The Genteel Ladies

TYPOGRAPHY AS ART

The Genteel Ladies – or, to give them their full name, The Caves Beach Genteel Ladies Painting and Tea Society – are a group of already prize-winning emerging artists that practice in a group in Caves Beach.  For their first group show we were faced with the problem of how to represent this disparate group with such differing artistic styles, and stay true to the joie de vivre they exhibit across all the items they required – not just a website design, but matching flyers, a show catalogue, and social media graphics.  Of course, we’d also have to include a logo design and an icon!

Direction came from their nostalgically whimsical name, as much humour as a poke against pretension, echoing the late ’60s fad for Edwardiana and Victoriana.

We referenced the handbills and posters for Music Halls and other entertainments from the dawn of the 20th century.  With no way to quickly and cheaply use colour or artwork in their printings, these relied on using many typefaces and sizes for emphasis on a poster, as well as on stock decorative lines used to separate sections.

FLYERS AND WEBSITE DESIGN AS ONE

We followed the artistic maxim ‘Good Artists Copy, Great Artists Steal’, and used the antique references as inspiration for our designs.  We matched antiquated-looking fonts with text mimicking the flowerier excesses of those times.  These were set in a single colour, a bold crimson lifted from the host gallery’s logo, so that there was a tie-in to them.

These formed that cornerstone of the design for the flyers, and those elements were shared and remixed in parallel for the responsive website design so that they closely matched each other, no matter the format.

LOGO AND ICON DESIGN

The wordy nature of their name and the typography-based design work did make icon design a little trickier; when designing for a favicon you can’t really pack almost 50 letters in with any clarity.  You’ll notice that even Facebook, with only 8 letters, whittled it down to an ‘f’.

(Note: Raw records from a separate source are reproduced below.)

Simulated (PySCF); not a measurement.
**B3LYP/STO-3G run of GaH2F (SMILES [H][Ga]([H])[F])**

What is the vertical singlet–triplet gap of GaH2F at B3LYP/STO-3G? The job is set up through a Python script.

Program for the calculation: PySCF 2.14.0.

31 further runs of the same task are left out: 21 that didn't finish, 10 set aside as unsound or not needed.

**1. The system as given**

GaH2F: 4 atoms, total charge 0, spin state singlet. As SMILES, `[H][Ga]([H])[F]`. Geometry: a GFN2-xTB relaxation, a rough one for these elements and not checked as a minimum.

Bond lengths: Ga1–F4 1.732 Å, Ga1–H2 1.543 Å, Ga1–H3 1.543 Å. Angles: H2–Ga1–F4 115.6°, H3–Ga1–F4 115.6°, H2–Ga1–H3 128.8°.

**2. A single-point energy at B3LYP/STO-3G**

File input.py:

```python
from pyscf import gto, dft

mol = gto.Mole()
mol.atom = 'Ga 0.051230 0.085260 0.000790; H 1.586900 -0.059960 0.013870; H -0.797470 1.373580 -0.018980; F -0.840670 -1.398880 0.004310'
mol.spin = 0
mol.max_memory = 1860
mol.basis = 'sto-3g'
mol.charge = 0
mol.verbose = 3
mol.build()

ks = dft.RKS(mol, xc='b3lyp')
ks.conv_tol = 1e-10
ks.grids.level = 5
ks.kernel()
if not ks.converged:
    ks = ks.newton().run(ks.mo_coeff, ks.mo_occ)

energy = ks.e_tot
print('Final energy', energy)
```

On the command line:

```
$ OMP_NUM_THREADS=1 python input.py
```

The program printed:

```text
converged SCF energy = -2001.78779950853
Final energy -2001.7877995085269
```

Instead we leaned heavily on the stock decorative lines idea as we’d used in the flyers and website design.  Using these as a border in full black on a white square, we set the initial ‘GL’ in crimson in the centre.  Even in a browser tab the antique style is recognisable, and as an icon or tile it stands out as both different yet clear, and immediately and strongly links with the full-text version.

SOCIAL MEDIA GRAPHICS

The logo and icon design then fed through to the social media graphics, which themselves complete the circle back to the flyers and website design.  Re-using the remixable elements as we had earlier, we now added in the framing from the logo and icon.  However, since we were less limited by size and shape as were were with the logo and icon, we could play to the varying rectangular bounds of the various social media and use more ornate borders, extending the antique and paper references as though these social media sites were the personal journals of the Genteel Ladies, with their bookplates attached.

THE CATALOGUE

The catalogue was, unsurprisingly, again developed from the same set of typographical elements.  The main difference was that for lower cost the catalogue was reproduced in monochrome.  This was not a great drawback since it echoed the original historical reason for this style, the lack of cheap colour reproductive processes available.  As might be expected the design held up well, looking even more the part of a music-hall handbill.